Israel strikes targets in southern Syria after demanding demilitarisation
Israeli warplanes have carried out several airstrikes on military targets outside Damascus and in southern Syria, as Israeli officials warned the country's army not to move south of the capital city.
Israeli jets struck military sites late on Tuesday in the town of Kiswah, south of Damascus, as well as in the southern province of Deraa, local Syrian media reported.
The Israeli defence minister, Israeli Katz, confirmed the strikes in southern Syria and warned that Israel 'will not allow southern Syria to become southern Lebanon'.
Katz added that 'any attempt by the Syrian regime forces and the country's terrorist organisations to establish themselves in the security zone in southern Syria will be met with fire'.

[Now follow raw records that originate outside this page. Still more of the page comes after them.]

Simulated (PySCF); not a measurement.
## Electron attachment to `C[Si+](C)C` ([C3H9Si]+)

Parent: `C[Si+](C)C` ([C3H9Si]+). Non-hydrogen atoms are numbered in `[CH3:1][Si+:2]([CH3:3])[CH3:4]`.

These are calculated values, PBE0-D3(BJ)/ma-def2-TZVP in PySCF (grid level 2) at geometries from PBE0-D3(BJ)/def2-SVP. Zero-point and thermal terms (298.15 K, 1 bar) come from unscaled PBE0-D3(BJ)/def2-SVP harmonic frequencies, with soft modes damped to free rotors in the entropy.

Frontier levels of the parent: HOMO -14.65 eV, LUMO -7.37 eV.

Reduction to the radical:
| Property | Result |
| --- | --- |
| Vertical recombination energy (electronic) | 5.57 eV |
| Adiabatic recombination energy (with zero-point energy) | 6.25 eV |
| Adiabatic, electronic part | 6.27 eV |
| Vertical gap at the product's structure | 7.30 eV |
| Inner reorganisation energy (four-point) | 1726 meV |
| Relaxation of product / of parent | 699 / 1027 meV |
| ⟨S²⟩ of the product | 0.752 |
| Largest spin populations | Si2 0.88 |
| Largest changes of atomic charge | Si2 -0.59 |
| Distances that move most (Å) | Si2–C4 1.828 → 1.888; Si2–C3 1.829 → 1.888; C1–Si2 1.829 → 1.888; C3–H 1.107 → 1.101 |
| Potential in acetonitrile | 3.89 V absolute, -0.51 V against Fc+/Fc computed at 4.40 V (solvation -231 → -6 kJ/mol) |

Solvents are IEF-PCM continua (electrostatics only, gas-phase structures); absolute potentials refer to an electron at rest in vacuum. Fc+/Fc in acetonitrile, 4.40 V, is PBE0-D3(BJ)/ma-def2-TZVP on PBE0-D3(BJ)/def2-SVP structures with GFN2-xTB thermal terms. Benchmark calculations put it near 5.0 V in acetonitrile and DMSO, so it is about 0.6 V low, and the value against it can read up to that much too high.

Two days earlier on Sunday, the Israeli prime minister, Benjamin Netanyahu, demanded the complete demilitarisation of southern Syria.
Shortly after a Syrian rebel offensive led by Islamist opposition group Hayat Tahrir al-Sham toppled the Assad regime on 8 December, Israeli forces entered the UN buffer zone between Israel and Syria. Israeli forces have remained there ever since, despite protests by Syria's new government and the UN, which monitors the demilitarised zone between the two countries.
Israel's air force also carried out hundreds of airstrikes against weapons depots, naval bases and Syrian military infrastructure in the weeks after the fall of the Assad regime in an attempt to prevent the weaponry from falling into rebel hands. Israeli airstrikes in Syria had mostly stopped since the new year.
Hours before the Israeli bombings on Tuesday, Syria condemned Israel's invasion of the buffer zone and called for it to withdraw its forces from Syrian territory. The statement was issued at the end of a national dialogue conference which gathered hundreds of Syrian activists and leaders to plan the country's post-Assad political transition.
Besides verbal condemnations, the new Syrian government has not confronted Israeli forces in Syria. Battered by 14 years of civil war and still building the country's new army, the Syrian military has little capacity for a fight with its heavily armed southern neighbour.
Though Syria officially dissolved all military factions on 29 January, the new government has not yet managed to form a new national army. In practice, disparate militias still are not entirely under state control, with the defence ministry still working out how to absorb tens of thousands of rebel fighters.
Prior to the fall of Assad, Israeli bombed Syria periodically, though it usually did not publicly claim responsibility for the strikes. Most of Israel's military activity in Syria was concentrated on Iranian forces and weapons transfers to Hezbollah in Lebanon.
Hezbollah and Iranian-backed forces left Syria in the run-up to the fall of Assad. However, Israel also views Syria's new rulers with suspicion, with Israel's foreign minister, Gideon Saar, on Monday calling the new rulers of Syria a 'jihadist, Islamist terror group'.